It’s no surprise that renters believe leasing a home is more affordable than buying one outright. But increasingly, more homeowners are coming to the same conclusion.
More than 82% of tenants think renting is cheaper than purchasing a home, according to a recent Freddie Mac report. That’s the highest it’s been since the government-sponsored enterprise, which backs mortgages, created the survey in 2016. Meanwhile, 17% of homeowners now feel the same way. That may be a much smaller portion, but it’s a significant jump compared with about 10% nearly a year earlier.
Freddie Mac teamed up with Harris Insights & Analytics to survey more than 4,000 adults in April to come up with its findings.
“This change is surprising given that the costs of financing a home have actually declined in many parts of the country in the last year,” says Danielle Hale, chief economist of realtor.com®. According to the company’s data, 74 of the 100 largest U.S. metros saw lower costs in May.

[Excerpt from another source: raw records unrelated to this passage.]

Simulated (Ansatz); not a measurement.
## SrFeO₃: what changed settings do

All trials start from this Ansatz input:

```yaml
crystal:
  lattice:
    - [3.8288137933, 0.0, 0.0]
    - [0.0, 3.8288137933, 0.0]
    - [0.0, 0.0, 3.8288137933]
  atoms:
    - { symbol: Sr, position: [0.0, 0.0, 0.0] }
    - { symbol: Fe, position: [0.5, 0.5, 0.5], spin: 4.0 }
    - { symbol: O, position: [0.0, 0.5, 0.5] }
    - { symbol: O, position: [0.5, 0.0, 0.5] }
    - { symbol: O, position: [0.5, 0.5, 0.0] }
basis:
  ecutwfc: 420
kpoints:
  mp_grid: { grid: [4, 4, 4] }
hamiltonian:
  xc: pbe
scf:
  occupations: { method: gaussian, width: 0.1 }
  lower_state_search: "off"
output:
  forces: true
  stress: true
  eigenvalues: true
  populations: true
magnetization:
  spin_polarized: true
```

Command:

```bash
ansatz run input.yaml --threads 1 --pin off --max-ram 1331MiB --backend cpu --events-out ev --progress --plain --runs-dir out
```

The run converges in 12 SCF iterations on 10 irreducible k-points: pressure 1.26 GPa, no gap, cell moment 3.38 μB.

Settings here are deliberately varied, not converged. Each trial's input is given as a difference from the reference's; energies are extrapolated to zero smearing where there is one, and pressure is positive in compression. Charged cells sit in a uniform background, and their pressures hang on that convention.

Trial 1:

She acknowledged, though, that for most people, it’s not the monthly mortgage payments that are an issue, but the upfront cash required to buy a home. And it’s not just those struggling to make ends meet who have difficulty with that. About 72% of middle-income renters said coming up with a down payment and closing costs was an obstacle they faced in buying a home; in fact, 39% of them said it was a major hurdle.
“Affordability remains the essential factor when it comes to determining whether to rent or purchase a home,” David Brickman, president and incoming CEO of Freddie Mac, said in a statement. “The cost of housing is having a significant impact on households of every age, size, and location.”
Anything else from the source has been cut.